Programs are evaluated on standards by one general analyst. However, for each standard, we randomly select a sample of programs (generally twenty percent of programs evaluated on the standard) 57for evaluation by a second analyst. The figure below provides a graphic depiction of this process for the Student Teaching Standard.

In each case, based on the indicator evaluations, a standard grade between "A" and "F" corresponding to a range of scores from "meets standard" to "does not meet standard," is automatically generated. For selected standards, programs that not only meet but go above and beyond the requirements of the standard earn "strong design" on that standard, represented as an "A+."

For the sample of programs that are analyzed by two analysts, when the score produced by both analysts is identical, the analysis of one is chosen randomly by the database to represent the final score. As is explained in greater depth in the description of the RevStat management system posted here, any difference of one grade in program scores based on evaluations by two analysts (for example, one evaluation leading to a score of "B" and one leading to a score of "A") leads to "coding up," an automatic awarding of the higher of the two scores. Any difference of two or more levels in scores triggers an "exceeds variance" signal that requires team leader investigation and resolution.58 Instances of excessive variances are monitored through the RevStat process; whenever variances approach 10 percent, action is taken to improve fidelity to scoring protocols or to modify the scoring process as necessary.

State context.
States regulate teacher preparation programs extensively. A teacher preparation program must show that it meets its state's standards to earn approval to train and recommend candidates for licensure and must undergo reapproval every five to seven years thereafter.

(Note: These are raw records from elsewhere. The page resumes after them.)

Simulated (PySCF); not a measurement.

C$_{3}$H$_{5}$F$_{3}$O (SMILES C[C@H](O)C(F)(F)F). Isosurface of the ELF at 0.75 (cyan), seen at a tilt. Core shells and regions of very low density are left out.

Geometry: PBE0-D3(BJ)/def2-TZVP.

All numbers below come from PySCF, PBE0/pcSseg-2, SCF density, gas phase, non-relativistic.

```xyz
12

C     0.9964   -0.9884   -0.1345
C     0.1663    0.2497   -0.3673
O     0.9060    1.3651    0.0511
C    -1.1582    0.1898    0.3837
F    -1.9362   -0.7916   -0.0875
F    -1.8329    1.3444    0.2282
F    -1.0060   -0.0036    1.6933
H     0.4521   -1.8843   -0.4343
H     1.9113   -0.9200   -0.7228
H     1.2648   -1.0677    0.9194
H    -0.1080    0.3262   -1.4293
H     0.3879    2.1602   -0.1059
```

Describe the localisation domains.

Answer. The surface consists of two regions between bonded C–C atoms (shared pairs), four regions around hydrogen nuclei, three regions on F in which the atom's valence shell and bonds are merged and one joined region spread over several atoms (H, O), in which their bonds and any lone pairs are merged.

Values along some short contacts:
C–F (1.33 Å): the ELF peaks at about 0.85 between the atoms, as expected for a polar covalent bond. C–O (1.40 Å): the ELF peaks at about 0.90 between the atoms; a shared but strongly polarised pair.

We therefore thoroughly examine all relevant state regulations as part of our scoring processes for every standard. We begin with the findings of our comprehensive State Teacher Policy Yearbook and investigate further when necessary. In considering state regulations, we follow these general principles:

  • Give credit for building on strong regulations: We give credit to programs explicitly affirming state regulations that improve program quality. In Texas, for example, programs that affirm that they only admit applicants who achieve scores on the Texas Higher Education Assessment (THEA) that exceed by any amount the state's initial thresholds meet the Selection Criteria Standard.59

  • Hold programs responsible for ensuring candidates are prepared: The ambiguity and complexity of state regulations do not relieve programs of doing what is necessary to make sure that their graduates are well equipped to help students learn. For example, 21 states offer only K-12 certification for special education teachers. Programs in those states have an obligation to make sure that their special education candidates have adequate content knowledge, so we evaluate programs for content preparation for both the elementary and secondary grades.
The impact of state regulations on our analysis.
To provide a more detailed sense of how state regulations impact our analysis, we provide examples below of two standards where context is crucial, and two standards where it has no impact.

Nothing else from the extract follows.